Secret Habitat explores the phenomena of procedural art

Strangethink no longer wants us to climb, or flee, or discover sacred transdimensional pathways. He wants us to walk an appreciative step through his exhibitions. Perhaps it’s a hangover from being possessed by an “art-demon”—or the next manifestation of such—as in his game Secret Habitat he dedicates an entire digital space to procedurally generated gallery experiences.

The polychromatic bogs that fester in the soft lavender soil of the game’s flattened island are occasionally stricken by the sloped black appendages of these galleries. Despite the inadequate foundations, these galleries have somehow taken root here, clinging stubborn like barnacles to a once prosperous organism that it now leaches of lifeblood. They stand like black churches, with the industrial ribbings of factories, and glass windows that reflect the surrounding colors like square pieces of rainbow.

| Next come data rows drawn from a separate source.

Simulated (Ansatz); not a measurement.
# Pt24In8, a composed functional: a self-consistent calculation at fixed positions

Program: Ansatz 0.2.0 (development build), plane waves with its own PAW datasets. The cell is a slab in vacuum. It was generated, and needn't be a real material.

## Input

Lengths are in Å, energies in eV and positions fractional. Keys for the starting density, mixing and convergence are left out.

You feel something, a fascination with the strange and alien artistry 

There’s a fight going on here that you can’t see. It’s between the quasi-natural outside spaces of the lumpy island, and the angular obsidian structures with their lavishly produced and deliberately manufactured interiors. This is further distinguished in the commands upon your movement. While inside, you’re forced to a walking pace by an invisible force; a stroll that encourages a civility, almost a decadence, in your manner. And this is important, as you are implicitly required to construct each gallery experience for yourself.

There are tape players inside, sometimes up to four of them, which require your touch in order to blurt a primal groan of painful machine screams and what sound like the choruses of lost souls into the air. Like an engulfing perfume, the noise sets a tone that you can almost choke on. And then, with your footsteps you sway between the art works, delighting in a haunting kind of titillation as you match sounds, words, and paintings to create a holistic creature from the sensory formulae.

You connect the two-worded titles, such as “Walk Band,” and “Fight Strange,” with the liquid circuitry that froths and creams, or sometimes is dashed and smeared, across the inner spaces of each grey frame. I came across one painting called “First Tree,” and swear I could make out the silhouette of an enormous trunk and twisted twigs in the creases of its purple crystalline scene. Anyway, you feel something, a fascination with the strange and alien artistry. We, as humans, adore the act of manufacture, that’s one of our defining characteristics as a species, and these galleries give us assorted parts to connect into a whole formed of our own meaning. It’s ravishing, and so you’re compelled to head out to find more when the current gallery is exhausted of fabrication.

Once outside, the contrast is immediately present as you can run swiftly into the pools of rippling water, frolicking in the splashes. Even the trees dance as if caught up in a heat wave of excitement with your rushing presence. The bourgeois manner of the interior disappears in this outer ur-swamp. You may even get lost in the exhilaration for a moment; almost forgetting about the pleasantries of the galleries.

I see Secret Habitat as a commentary on the connection between nature and artificiality. 

And when you do recall the paintings you saw, you might start to match their abstract contours with the shapes of the trees around you, and see similarities in the sludging formations of the muddy banks at your foot. There are certain parallels to be drawn here, certainly. Perhaps you realize that both the galleries and their surrounding bogs are atomically identical in that they are procedurally generated. The only difference is how explicit the diegesis is: nature is borderless while the galleries give us frames to focus our consumption.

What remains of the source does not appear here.